Jerry Saltz to MoMA’s Trustees: Please, Reject This Awful Expansion Plan

Saltz to MoMA: Please do not build this. Photo: Courtesy of Museum of Modern Art

To the Trustees of the Museum of Modern Art:

I write to you about the Museum of Modern Art’s planned redesign, including the removal of the former American Museum of Folk Art. Last week, Diller Scofidio + Renfro unveiled a design that replaces AFAM — a useless place for the exhibition of art, and a building whose demolition I have advocated — with even worse spaces. Their generic technocratic edifice is scornful to art, and will be less conducive to looking at art than the building it will replace. These designs are contemptuous of art, artists, and the museum. On behalf of the art community, I implore the trustees and board members to stop and reconsider the entire plan.

The conventionally chic spaces DS+R is offering you will not alleviate MoMA’s overcrowding or its lack of space for the permanent collection before 1980. This design is an illness pretending to be its own cure. What DS+R propose will forever alter the course of this great museum, transforming MoMA into an amusement park where people will look at other people looking at other people looking at people trying to look at art. This isn’t museum architecture; it’s heady stagecraft that trivializes most art and turns looking into nifty convivial public entertainment. Fast-approaching construction deadlines are not reasons to go forward with this ill-thought-out plan, done in a rush to rectify problems caused by the Taniguchi reconstruction in 2004.

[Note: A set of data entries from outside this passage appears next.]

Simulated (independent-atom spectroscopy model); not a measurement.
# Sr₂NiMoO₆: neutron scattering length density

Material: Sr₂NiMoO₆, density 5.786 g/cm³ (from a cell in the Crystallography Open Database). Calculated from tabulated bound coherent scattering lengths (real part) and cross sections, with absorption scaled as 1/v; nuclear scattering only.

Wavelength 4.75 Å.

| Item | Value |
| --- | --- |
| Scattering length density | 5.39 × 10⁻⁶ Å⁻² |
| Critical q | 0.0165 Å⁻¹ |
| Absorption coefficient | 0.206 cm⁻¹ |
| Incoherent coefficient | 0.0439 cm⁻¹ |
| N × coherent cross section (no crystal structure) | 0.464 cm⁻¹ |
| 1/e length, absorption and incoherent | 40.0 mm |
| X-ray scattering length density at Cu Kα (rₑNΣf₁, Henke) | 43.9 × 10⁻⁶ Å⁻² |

The Sculpture Garden is to be open to the public from West 54th Street. A lovely egalitarian gesture. However, this instantly converts a peaceful space from secret garden to town square or mall walk. It will no longer be possible to gaze at art uninterrupted here, or have a private moment. You will have eliminated one of New York’s few great sanctuary spaces.

West 53rd Street will be the site of the double-height glass-faced galleries you’re calling the Gray Box and the Art Bay. These spaces are intended for performances, events, installations, and such. Mr. Lowry says, “This is the influence of PS1.” Everyone loves PS1; but MoMA isn’t PS1. Nor should it be! This plan will create havoc on West 53rd Street, as people carrying synthetic coffee drinks will stand there gawking at people who are trying to focus on the art inside this box. You will have built galleries that are useless for anything that needs time, quiet, concentration — the creation of which is supposed to be the point of this arduous reconstruction. No one bemoans MoMA’s dearth of performances, installations, or transparency. All bemoan MoMA’s lack of space for the pre-1980 permanent collection.

The additional space for that collection will amount to 30,000 square feet. That’s about one Chelsea megagallery, not nearly enough room for showing the planet’s definitive collection of modern art. DS+R hasn’t said yet what it plans for these crucial spaces. We may expect similarly anemic, useless mediocrities.

When I met with your architects and director for three hours last week, they spoke endlessly about performance art, lectures, and installations, and about “accessibility,” “transparency,” and “flow.” They never once uttered the words painting, sculpture, drawing, or photography. This disfigured logic and delusional drivel maintains that discrete objects, especially things that need walls or quiet, are suspect or wearisome. Anyone who understands art still believes that making and displaying things on the wall remains a visionary way of imaging worlds. By building faddish sham spaces like glass-fronted corridor galleries, you will further alienate your first constituency — the wide and diverse art community. MoMA is about to commit an irrevocable masochistic act, a self-destructive abandoning of its first purpose.

Please stop. Reconsider. Don’t be handmaidens to this grotesque tragedy inflicted on a museum built on the backs of artists and the largess and love of art of people like you. MoMA is at a point of no return. This plan should be scrapped.

Respectfully, and with regrets, 
Jerry Saltz
Senior Art Critic, New York Magazine

* Editor’s note: This post has been revised. An earlier, unfinished edit was briefly posted in error.